In the Lectionary

The seed, the sower and the Source: Matthew 13:1-9, 18-23

When a seed is snapped up by a bird of the air, the seed’s journey isn’t necessarily over.

I have been preparing to walk across northern Spain on the Camino de Santiago, a journey that pilgrims have made for a thousand years. In order to break in my hiking boots, I’ve been walking through Atlanta. I expected to notice neighborhoods and neighbors in new ways, and to find little places of sacred rest. I was able to do that when I was on well-paved sidewalks, but most of the time I was walking on sidewalks that were cracked and broken, or they were nonexistent. I was busy trying not to twist an ankle, trip over a root or step into a hole. Instead of a grand view, I got a close-up of the ground right under my feet.

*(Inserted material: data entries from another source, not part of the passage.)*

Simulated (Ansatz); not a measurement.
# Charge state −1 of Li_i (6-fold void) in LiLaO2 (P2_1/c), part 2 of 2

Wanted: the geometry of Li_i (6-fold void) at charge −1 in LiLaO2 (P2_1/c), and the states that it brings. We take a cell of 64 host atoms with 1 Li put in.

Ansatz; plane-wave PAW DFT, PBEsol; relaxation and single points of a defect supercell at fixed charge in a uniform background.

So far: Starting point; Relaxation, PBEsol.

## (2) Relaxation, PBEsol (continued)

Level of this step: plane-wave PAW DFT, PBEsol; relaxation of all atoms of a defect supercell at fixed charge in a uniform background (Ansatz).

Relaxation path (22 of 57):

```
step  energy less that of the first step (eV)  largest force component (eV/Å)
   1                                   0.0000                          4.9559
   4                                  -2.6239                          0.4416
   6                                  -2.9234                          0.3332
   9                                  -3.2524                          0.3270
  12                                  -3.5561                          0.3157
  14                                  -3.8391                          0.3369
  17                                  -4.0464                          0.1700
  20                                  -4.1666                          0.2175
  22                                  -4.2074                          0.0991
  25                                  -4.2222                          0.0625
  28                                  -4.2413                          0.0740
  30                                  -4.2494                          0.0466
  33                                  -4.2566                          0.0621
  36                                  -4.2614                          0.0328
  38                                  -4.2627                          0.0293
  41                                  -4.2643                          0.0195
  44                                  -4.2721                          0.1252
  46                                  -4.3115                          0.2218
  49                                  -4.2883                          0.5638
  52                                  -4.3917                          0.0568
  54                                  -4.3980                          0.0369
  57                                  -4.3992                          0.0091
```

It wasn’t entirely clear which soil was good soil, which was rocky ground and which was thorny overgrowth. Beautiful flowers pushed their way through cracks in cement, for example, their beauty an example of God’s handiwork in a city of concrete. At another point on my hike, my meditation was interrupted by the squawking of birds flocking in mulberry bushes and gorging on ripe, red fruit. I learned in a very direct way that when a seed is snapped up by a bird of the air, the seed’s journey isn’t necessarily over. Wiping off my shoulder, I continued my journey.

With Jesus’ parable of the seed and the field in my mind, I became caught up in the mystery of life around me. The city terrains were mixed together in marvelous interrelated patches of fertile and questionable soil, with plants that grew according to their own beauty in both places, plants that horticulturalists would call weeds. Growth was happening in every corner of my journey.

It struck me that my inner terrain was more like the patchwork terrain of my hike than the neatly differentiated terrain in the parable of the sower and the seed. My life is filled with patterns that are so well trodden, overlapping and sunbaked that it’s virtually impossible for the seed of the word to take root. I’m often afraid to let new growth occur on those well-traveled tracks, lest I be forced to build a whole new path. I’ve got weeds of fear and doubt that choke out the most hopeful messages planted by the most determined sower. And it would be embarrassing to list all the different faith practices that I’ve been excited about and then abandoned—the latest prayer beads, icons or meditative texts.

Yet my struggling faith, as full of weeds as it is, has been the place where I have been able to connect with others. The cracks in the facade, the moments when people have seen past my smooth attempts to pull off a good harvest, have been exactly the moments when seeds of the genuine harvest began to sprout. God has turned my weaknesses to strength in the fields of God’s harvest, and I’ve seen signs of the full harvest of heaven already, even before results of that harvest are carried into the barn. For me, this parable pulls back the curtain and allows us to see the mystery of Christ present and planted in all things.

By now I recognize all the different soils inside my spirit. I have heard and studied the word, but I fail to understand it. I’ve been filled with great joy at the power of the word proclaimed, only to have forgotten it when life called for me to stand in solidarity with those who suffer. I carry Christ planted deep within my consciousness but then wander off into the luxurious temptations of American life. But this common, imperfect life becomes holy ground when God is present. When I remember that the Christ of the harvest is at work within the fields of my own spirit, I see the whole world as a place alive with the reign of God, and the church as a field alive and growing with the presence of Jesus, all of us both good soil and solid rock.

When I learned this parable as a child, I looked around me to see who had a shallow faith, who was swept up in cultural temptations, or who was simply too hard to be ground for God’s grace. I determined to keep on the straight and narrow so that I would be gathered in with the harvest. But I’ve come to recognize that this parable is not about our power, but about the power of God to grow a harvest. There’s no explaining why seed grows in this place and not that place, on this ground or that path. The miracle is God’s power to bring out of the harvest fruit that will yield mercy and justice, compassion and forgiveness. Thanks be to God that the sower sows and will sow until the whole world blooms a hundredfold.

Bradley E. Schmeling

Bradley E. Schmeling serves on the pastoral staff at Gloria Dei Lutheran Church in St. Paul, Minnesota.